Trade

There Will Be No “Phase Two”

Written by SK Ashby

While "phase one" of Trump's "greatest and biggest deal ever" remains up in the air, we already had plenty of reasons to doubt there would ever be a "phase two" and we can include the words of government officials in that assessment now.

"Phase two" of a deal would supposedly tackle the hard questions of structural reforms in China's economy while "phase one" would more or less function as a truce with little in the way of substantive changes.

Some officials say they they won't discuss phase two in 2020 because they don't know if Trump will be in the White House in 2021.

Officials in Beijing say they don’t anticipate sitting down to discuss a phase two deal before the U.S. election, in part because they want to wait to see if Trump wins a second term.

“It’s Trump who wants to sign these deals, not us. We can wait,” one Chinese official told Reuters.

Representative Jim Costa, a California Democrat who sits on two key agricultural committees, said in Congress on Wednesday that “pragmatic” Chinese sources had told him the same thing.

It's a long way off, and I shudder to even write the words, but even if Trump is reelected I don't expect there will ever be a phase two.

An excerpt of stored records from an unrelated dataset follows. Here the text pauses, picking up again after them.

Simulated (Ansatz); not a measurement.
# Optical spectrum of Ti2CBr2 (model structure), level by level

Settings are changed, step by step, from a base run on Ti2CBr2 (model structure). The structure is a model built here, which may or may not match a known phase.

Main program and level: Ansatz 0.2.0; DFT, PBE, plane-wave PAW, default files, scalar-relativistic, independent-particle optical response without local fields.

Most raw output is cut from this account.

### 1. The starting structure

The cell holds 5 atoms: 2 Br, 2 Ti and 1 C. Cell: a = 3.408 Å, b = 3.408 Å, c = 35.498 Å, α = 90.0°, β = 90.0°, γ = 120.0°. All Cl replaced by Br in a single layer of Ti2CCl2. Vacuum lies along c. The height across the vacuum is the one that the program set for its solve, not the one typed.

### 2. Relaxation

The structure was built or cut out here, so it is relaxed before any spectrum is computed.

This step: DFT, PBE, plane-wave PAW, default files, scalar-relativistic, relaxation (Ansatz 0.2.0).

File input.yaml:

If it's true that China won't engage in serious talks about a second phase in the next year, I expect "phase one" will fall apart. It seems unlikely that Trump could make it through an entire year of feeling ignored by Bejing without ripping apart his own deal and escalating again. Trump can barely make it through a month without doing that even when he's not on the campaign trail.

Reuters also reports that Chinese officials don't want to appear as if they're "kowtowing to U.S. interests" by making big, structural changes; something that Trump makes even more difficult each time he opens his big mouth and attacks China's sovereignty.